You are viewing a plain text version of this content. The canonical link for it is here.
Posted to user@hive.apache.org by Abhishek <ab...@gmail.com> on 2012/09/29 05:56:16 UTC
Cartesian Product in HIVE
Hi all,
I have use case where we are doing Cartesian product of two tables with
One table with
990k rows
Second table
20k rows
Query is Cartesian product of just two columns.
So it comes around 20 billion rows
For one hour it is processing like around 5 billion rows.
So the process takes around 4 hrs.
I have over riden some of the properties in hive
>> Set io.sort.mb=512
Set mapred.reduce.tasks=17
>> Set io.sort.factor=256
>> Set mapred.child.jvm.opts=-Xmx2048mb
>> Set hive.map.aggr=true
>> Set hive.exec.parallel=true
>> Set mapred.tasks.reuse.num.tasks=-1
>> Set hive.mapred.map.speculative.execution=false
>> Set hive.mapred.reduce.speculative.execution=false
How can optimize it to get better results.
Even though I have set reduce tasks to 17, only one reduce is spawned for the query . Did I do some thing wrong ??

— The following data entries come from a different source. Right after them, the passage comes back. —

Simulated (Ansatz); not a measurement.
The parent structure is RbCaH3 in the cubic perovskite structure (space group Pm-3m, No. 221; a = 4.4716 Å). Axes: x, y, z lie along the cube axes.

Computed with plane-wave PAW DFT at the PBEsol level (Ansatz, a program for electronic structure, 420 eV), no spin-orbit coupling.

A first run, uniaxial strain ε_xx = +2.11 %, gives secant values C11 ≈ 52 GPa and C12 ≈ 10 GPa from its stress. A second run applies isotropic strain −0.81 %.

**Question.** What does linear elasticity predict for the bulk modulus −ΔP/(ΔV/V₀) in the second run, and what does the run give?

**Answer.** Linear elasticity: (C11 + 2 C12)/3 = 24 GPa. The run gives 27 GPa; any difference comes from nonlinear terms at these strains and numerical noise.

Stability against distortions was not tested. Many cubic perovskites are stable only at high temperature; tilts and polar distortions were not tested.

My cluster configuration is having
20 slave nodes running cdh3u5.
With 240 map slots
120 reduce slots
Block size is 128 mb
Memory on the slave node is 96GB
How can the query perform better??
How can I increase number of rows processed by reducer at a single moment, or per second
Can help is greatly appreciated.
Regards
Abhi
Re: Cartesian Product in HIVE
Posted by Abhishek <ab...@gmail.com>.
Thanks for the reply Bejoy.
I did not any order by in the query.
Here are the properities I have used and query, table sizes
----- set mapred.reduce.tasks=17;
set mapred.child.java.opts=xmx2073741824;
set io.sort.mb=512;
set io.sort.factor=250;
set mapred.reduce.parallel.copies=true;
set mapred.job.reuse.jvm.num.tasks=1;
set hive.mapred.reduce.tasks.speculative.execution=false;
set hive.mapred.map.tasks.speculative.execution=false;
CREATE TABLE t1 AS
SELECT /*+ STREAMTABLE(t2) */
t2.col1,
t3.col1
FROM table2 t2
JOIN table3 t3
table2 : 997406 rows
total bytes: 20848934 -- 19.88 mb
table3 : 20773 rows
total bytes: 353127 -- 0.33 mb
#of Mappers: 4
#of reducers: 1
Regards
Abhi
On Sep 30, 2012, at 9:35 AM, Bejoy KS <be...@outlook.com> wrote:
> Hi Abshiek
>
>
> No need of any similar columns for map join to work. It is just taking the join process to mapper rather then doing the same in a reducer.
>
> The actual bottle neck is the single reducer. Need to figure out why only one reducer is fired rather than the set value of 17. Are you using ORDER BY in your query? If so, it sets the number of reducers to 1.
>
> Can you provide the full console stack here so that we'll be able to understand your issue and help you better? (starting from the properties you set, your query and the error ). Also can you get the exact data sizes for two tables.
>
> Regards
> Bejoy KS
>
> > From: abhishek.dodda1@gmail.com
> > Date: Sat, 29 Sep 2012 07:44:06 -0700
> > Subject: Re: Cartesian Product in HIVE
> > To: user@hive.apache.org; bejoy_ks@yahoo.com
> >
> > Thanks for the reply Bejoy.
> >
> > I tried to map join, by setting the property mentioned by you and Even
> > increased the small table file size
> > 20k table size would be not more than 200 mb but it doesnot work.
> >
> > Cartesian product of tables, they dont have any similar columns does
> > map join work here??
> >
> > By applying below setting with STREAM TABLE HINT it was processing
> > around 5 Billion rows per hour,so process took around 4 hrs.
> >
> > Set io.sort.mb=512
> > Set mapred.reduce.tasks=17
> > Set io.sort.factor=256
> > Set mapred.child.jvm.opts=-Xmx2048mb
> > Set hive.map.aggr=true
> > Set hive.exec.parallel=true
> > Set mapred.tasks.reuse.num.tasks=-1
> > Set hive.mapred.map.speculative.execution=false
> > Set hive.mapred.reduce.speculative.execution=false
> >
> > By using this map join hint set hive.auto.convert.join = true; and
> > increasing the small table file size the job initiated but it was
> >
> > map 0 % -- reduce 0%
> > map 0 % -- reduce 0%
> > map 0 % -- reduce 0%
> > map 0 % -- reduce 0%
> > map 0 % -- reduce 0%
> >
> > Till 30 min it was like this, so i killed the task.
> >
> > My doubts are:
> >
> > -- I have increased the reducer number mapred.reduce.tasks to 17, but
> > the hive query engine fired only one reducer for the job.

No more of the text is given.